Six things happen on the Fourth of July.
1. The first thing is really two things, but they happen all at once. It’s my second day on the trail and I notice strawberries. I bend down to pluck one and I eat it–tart, cool against my tongue. I close my eyes. I open them again and on the trail ahead of me strut two baby birds.
“DUCKS!” I squeal.
They are not ducks. They couldn’t be ducks. There’s no water nearby, and anyhow I can recognize that they are not ducks. They waddle, tiny and round and fluffy, with a level of arrogance all out of proportion to their cuteness. An adult, presumably their mother, pops from the grass to the left of the trail. Her tail arches, ruffled like a tiny turkey. She’s mad, mad, mad at me. Her neck feathers stick out in an irregular fin, like forehead veins. She stomps toward me and thrusts her beak and clucks. She’s a grouse, I’m pretty sure.
“Duck!” I say to her again, delighted.
She raises her wings and fluffs out all her feathers and if she had teeth they would be bared. I inch past her, stepping gingerly and sideways. “Sorry, mama,” I tell her. Once I’m past I grin.
Strawberries and grouse, all at once! What a trail!
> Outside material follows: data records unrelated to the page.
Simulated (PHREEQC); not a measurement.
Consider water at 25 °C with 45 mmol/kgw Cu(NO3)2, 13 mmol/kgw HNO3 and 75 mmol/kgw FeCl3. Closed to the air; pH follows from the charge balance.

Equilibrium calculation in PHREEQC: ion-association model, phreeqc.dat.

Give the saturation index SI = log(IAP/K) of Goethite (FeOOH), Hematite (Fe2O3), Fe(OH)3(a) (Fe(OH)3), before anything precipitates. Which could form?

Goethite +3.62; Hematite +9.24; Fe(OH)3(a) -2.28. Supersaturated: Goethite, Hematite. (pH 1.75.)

2. I come to my first view.
3. The Colorado Trail is divided into 28 segments. On average they’re each about 15 miles long, but some are longer (the longest is about 32 miles) and some are shorter (closer to 10).
Today I finish Segment 1 around midday and stop for water at the South Platte River. It’s got white water here this time of year; it hustles along its bed like it’s got someplace really urgent to be. I find a spot in the shade and dip my water bottles in, again and again, to fill all of them. Segment 2 is 13 miles of no reliable water. I’ll need to dry camp tonight.
The Kentuckians appear–Adam, the twentysomething I’d met on the road yesterday, and his father and younger brother. I’d assumed I was the slowest hiker on the whole trail. I figured they had left me behind ages ago. They seem stoic and fit and more able, emotionally and phsyically, than I feel. I feel mercurial on the trail–strawberries and grouse one moment, deep frustration at myself about my aching body and slow pace the next.
Papa Kentucky comes and stands near me where I sit filling my water bottles. He points. “That poison ivy?”
I glance at the plant a few feet behind me. “Maybe,” I say.
He sits down. “Think it is,” he says. “Can’t hike anyplace in Kentucky for all the damn poison ivy. Fact, spring is the only time you can do anything. Summer’s too much poison ivy and fall you’re liable to get shot. Winter, you can hike, but no water stuff.”
I’m surprised he’s talking to me. The day before, as he’d hiked past me, he’d seemed unsmiling and grim, a hiker who gets it done.
It turns out he’s a downright chatterbox.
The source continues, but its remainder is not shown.